You are viewing a plain text version of this content. The canonical link for it is here.
Posted to issues@hive.apache.org by "Alexander Pivovarov (JIRA)" <ji...@apache.org> on 2015/06/01 23:25:17 UTC
[jira] [Commented] (HIVE-10841) [WHERE col is not null] does not work sometimes for queries with many JOIN statements

    [ https://issues.apache.org/jira/browse/HIVE-10841?page=com.atlassian.jira.plugin.system.issuetabpanels:comment-tabpanel&focusedCommentId=14568042#comment-14568042 ] 

Alexander Pivovarov commented on HIVE-10841:
--------------------------------------------

I looked at the query plans for both cases - remove.duplicatefilters false and true
if remove.duplicatefilters is false then
- Filter Operator predicates are added to Reduce step (including the predicates for "acct" table)
- But Filter Operator predicates still not added to Map step for "acct" table.

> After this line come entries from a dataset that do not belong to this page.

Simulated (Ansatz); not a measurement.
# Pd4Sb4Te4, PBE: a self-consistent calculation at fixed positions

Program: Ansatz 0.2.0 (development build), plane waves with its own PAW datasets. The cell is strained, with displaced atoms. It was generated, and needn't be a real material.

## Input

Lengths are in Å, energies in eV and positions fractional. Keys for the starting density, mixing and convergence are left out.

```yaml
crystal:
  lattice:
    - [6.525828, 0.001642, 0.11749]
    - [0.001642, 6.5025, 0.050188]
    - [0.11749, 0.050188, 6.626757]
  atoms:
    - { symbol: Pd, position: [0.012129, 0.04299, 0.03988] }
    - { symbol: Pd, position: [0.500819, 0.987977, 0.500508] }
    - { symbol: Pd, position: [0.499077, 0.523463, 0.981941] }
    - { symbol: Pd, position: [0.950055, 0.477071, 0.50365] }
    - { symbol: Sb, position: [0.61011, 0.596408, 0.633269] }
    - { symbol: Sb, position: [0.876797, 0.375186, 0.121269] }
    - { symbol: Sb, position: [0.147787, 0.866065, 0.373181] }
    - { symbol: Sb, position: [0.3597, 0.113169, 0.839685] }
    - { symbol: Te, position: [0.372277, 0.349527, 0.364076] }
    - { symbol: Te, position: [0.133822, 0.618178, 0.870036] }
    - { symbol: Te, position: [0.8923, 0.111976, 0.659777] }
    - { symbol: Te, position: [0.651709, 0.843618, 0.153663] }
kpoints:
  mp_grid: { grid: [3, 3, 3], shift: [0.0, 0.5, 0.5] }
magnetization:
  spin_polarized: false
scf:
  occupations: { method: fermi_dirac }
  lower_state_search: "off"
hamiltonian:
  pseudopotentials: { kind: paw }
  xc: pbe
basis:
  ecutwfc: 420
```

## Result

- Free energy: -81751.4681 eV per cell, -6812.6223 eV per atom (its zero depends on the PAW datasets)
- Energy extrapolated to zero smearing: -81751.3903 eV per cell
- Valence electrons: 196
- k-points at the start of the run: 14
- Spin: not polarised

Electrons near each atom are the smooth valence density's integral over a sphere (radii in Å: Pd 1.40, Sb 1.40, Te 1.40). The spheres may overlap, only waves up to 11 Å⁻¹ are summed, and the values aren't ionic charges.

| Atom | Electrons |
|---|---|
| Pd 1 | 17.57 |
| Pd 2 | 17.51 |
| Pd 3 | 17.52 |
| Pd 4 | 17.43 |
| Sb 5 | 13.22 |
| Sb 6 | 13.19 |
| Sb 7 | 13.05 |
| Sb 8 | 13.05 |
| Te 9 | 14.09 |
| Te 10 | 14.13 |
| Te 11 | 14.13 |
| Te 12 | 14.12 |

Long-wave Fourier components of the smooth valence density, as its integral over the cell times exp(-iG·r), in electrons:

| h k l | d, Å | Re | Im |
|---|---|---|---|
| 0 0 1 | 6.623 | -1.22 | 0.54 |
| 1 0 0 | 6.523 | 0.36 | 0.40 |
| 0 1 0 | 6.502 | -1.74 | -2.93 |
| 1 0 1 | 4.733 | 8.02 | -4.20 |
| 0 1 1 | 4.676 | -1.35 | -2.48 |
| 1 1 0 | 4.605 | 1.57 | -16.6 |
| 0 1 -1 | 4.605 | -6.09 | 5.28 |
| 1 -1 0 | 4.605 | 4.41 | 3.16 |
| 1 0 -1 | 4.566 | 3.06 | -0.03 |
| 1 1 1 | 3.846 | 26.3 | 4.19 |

I did some performance tests - looks like duplicating Filter Operator predicates to Reduce step does not affect the performance noticeably.
So, disabling hive.ppd.remove.duplicatefilters can be used as a good workaround until we find a way on how to fix query plan to include Filter Operator predicates on Map step for "acct" table.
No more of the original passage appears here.